One of Australia's most famous cheddars comes from a tiny town in Tassie, with a long cheese-making tradition.
Cheddar is probably the most famous hard cheese in the world. Mellow, deliciously golden and amazingly fragrant, it’s no wonder that this great English-style cheese is loved by young and old.
Jon Healey’s family was part of the old Pyengana Cheese Cooperative that produced high quality cheddar in the sleepy little town of Pyengana, in north eastern Tasmania. The Co-op operated from 1895 to 1958. A fourth generation dairy farmer and cheese maker, Jon was sent to Switzerland when he was 16 to learn the craft first hand. In 1992 he decided to carry on the family tradition and established the Pyengana Cheese Factory.
While several Tasmanian dairies make cheddar, Pyengana Dairy is the only one that utilises the stirred curd method. Stirring the curd allows the whey to drain out more easily and strengthens the curd. It also allows for the addition of salt at a later stage. To this day, Jon still uses his grandfather’s cheese vat, designed especially to make this kind of cheese and produces an old-style cloth-wrapped cheddar.
Wrapping the cheese in fine muslin adds extra flavour. By letting the cheese breathe and build its own character, a unique texture develops. A cloth-wrapped cheese is turned and wiped several times a week for the rest of its life to keep the mould away and help build its rind - a production method used for over a hundred years. The result is a “mild, sweeter, more nutty flavour,” says Jon.

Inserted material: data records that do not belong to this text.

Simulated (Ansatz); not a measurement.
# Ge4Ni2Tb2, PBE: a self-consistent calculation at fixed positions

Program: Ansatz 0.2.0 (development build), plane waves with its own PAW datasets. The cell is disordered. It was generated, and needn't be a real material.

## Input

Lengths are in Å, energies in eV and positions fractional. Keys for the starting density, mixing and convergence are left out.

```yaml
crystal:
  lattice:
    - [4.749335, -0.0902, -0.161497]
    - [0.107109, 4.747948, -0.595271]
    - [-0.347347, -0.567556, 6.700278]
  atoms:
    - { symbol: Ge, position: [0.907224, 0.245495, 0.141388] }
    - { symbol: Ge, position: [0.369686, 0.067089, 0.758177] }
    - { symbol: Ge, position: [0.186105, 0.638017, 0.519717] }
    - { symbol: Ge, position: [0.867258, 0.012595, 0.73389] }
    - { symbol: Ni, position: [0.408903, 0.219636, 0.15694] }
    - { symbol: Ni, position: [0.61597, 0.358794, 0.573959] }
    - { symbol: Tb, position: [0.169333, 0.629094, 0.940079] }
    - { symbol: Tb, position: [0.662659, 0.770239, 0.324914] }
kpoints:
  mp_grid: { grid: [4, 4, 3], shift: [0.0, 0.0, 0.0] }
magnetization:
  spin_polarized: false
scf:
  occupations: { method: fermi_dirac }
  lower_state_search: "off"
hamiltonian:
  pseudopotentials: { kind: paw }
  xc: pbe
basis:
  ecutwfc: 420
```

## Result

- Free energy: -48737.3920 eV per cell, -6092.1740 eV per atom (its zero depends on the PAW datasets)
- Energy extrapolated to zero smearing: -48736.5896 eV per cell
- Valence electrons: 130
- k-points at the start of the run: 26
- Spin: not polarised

All milk used in Jon’s cheeses comes from the Fresian cows on his 100 acre farm. He believes the minerals in their milk help the cheese to set. The cheeses are stored in wheels, ranging from 3 - 40 kilograms in weight, for up to two years at a constant 14 degrees and 80 percent humidity.
Why do people go crazy over cheddar? Jon thinks it’s because “the flavour changes as it ages, and stays on the palate until after you have consumed the cheese …and because of its crumbly texture”. As it ages it develops more of a “front palate”, becomes more crumbly and develops that characteristic cheddar “bite”.